Intel's Futurist Brian David Johnson Looks Out To 2020-2025

Tuesday, December 4, 2012

Futurism


 Futurism
Brian David Johnson is the futurist at Intel.  His job to look ahead 10 or 15 years and predicting how people will be interacting with processors and computers. To do his job, Johnson uses ethnographic research, technology exploration, trend analysis, and even science fiction to provide Intel with vision and direction of the future.
According to Intel, by 2020 processors going to become small enough that their cost and size will no longer be a concern. Prior to the company’s annual Developer Forum kick-off, a presentation was shown that gives the example of “Compute Moves to Zero” – that is, the point where computing is totally ubiquitous with our daily lives.

Intel often uses the Intel Developer Forum (IDF) as a platform to discuss its long-term vision for computing as well as more practical business initiatives.

At this year's event, Brian David Johnson, Intel's futurist and author of, Science Fiction Prototyping was the moderator for a panel discussion on the next five to ten years.

As seen in the picture below, Intel details the path that processors are taking. There are the biggest computing spaces, data centers, then PCs and laptops, and as chips have gotten smaller, mobile devices. Then, there’s nothingness, or “zero”, where computation is apparently ubiquitous and just a given for everything.
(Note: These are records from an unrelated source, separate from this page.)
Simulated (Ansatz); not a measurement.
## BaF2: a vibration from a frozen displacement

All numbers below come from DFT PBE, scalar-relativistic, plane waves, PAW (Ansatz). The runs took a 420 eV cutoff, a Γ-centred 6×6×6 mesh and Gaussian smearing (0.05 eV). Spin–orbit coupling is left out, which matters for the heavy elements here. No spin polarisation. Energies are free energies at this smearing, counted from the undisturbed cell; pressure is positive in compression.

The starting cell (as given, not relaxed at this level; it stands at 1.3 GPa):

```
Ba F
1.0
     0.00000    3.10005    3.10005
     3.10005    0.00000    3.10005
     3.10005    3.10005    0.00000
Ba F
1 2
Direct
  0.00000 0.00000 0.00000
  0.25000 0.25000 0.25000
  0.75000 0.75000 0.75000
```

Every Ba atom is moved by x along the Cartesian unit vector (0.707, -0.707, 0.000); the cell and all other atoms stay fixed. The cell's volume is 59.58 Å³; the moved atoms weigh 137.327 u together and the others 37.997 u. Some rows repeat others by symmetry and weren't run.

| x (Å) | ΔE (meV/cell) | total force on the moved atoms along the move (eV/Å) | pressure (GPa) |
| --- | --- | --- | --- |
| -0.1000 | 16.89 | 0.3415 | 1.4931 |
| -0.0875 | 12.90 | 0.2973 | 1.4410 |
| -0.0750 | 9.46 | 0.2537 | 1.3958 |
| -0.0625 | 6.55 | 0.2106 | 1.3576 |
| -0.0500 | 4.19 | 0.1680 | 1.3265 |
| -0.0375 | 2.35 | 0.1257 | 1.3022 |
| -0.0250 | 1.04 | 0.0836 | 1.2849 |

Justin Ratner, Intel's CTO is quoted as saying, "Science and technology have gotten to the point where what we build is only limited by our imaginations."  In the not-to-distant future, our watches, our eye glasses, and even our clothing will be equipped with processors and sensors.


Compute Goes To Zero


In 2013, Intel hopes to bring 14 nanometer chip technology to the market, and following Moore's Law this shrinking is projected to continue.  This means we could see 10nm in 2015, 7nm in 2017 and 5nm in 2019.

At 5nm, equally powerful current processors would go from being the size of a dime to about the size of an LED on your PC chassis. Essentially this means, chips could be produced so small, and their costs would be far less than they are today, potentially resulting in chips simply being everywhere. Not to mention spread into the poorest countries.

Brian David Johnson
Brian David Johnson - Image Source: Intel

Currently though, this is all science fiction, because for Intel and other companies to pull off these sorts of successes, there are major obstacles to overcome – and according to Johnson, that is precisely why he is employed as a futurist at Intel.

“My job is to look 10 to 15 years out and come up with a vision as to how people will interact with computers.”

As the leader of Intel's Tomorrow Project Johnson takes his research out into the world and gets people talking about the future.  Using science fiction as a guide, Johnson explains how science fiction can be used as a guide to predict or prototype the future, "You know that if we write science fiction based on science fact, it allows us to explore the human, cultural and ethical implications of technology. It enables us to ‘prototype’ our ideas. Even the futures that we don’t want are good fodder for this. Think about the combination of authoritarianism through constant surveillance, linguistics, changing history books – all of those awful things can be encapsulated by ‘Big Brother.’ George Orwell’s 1984 gave us a symbol of a future we didn’t want to see, and it’s part of the culture now."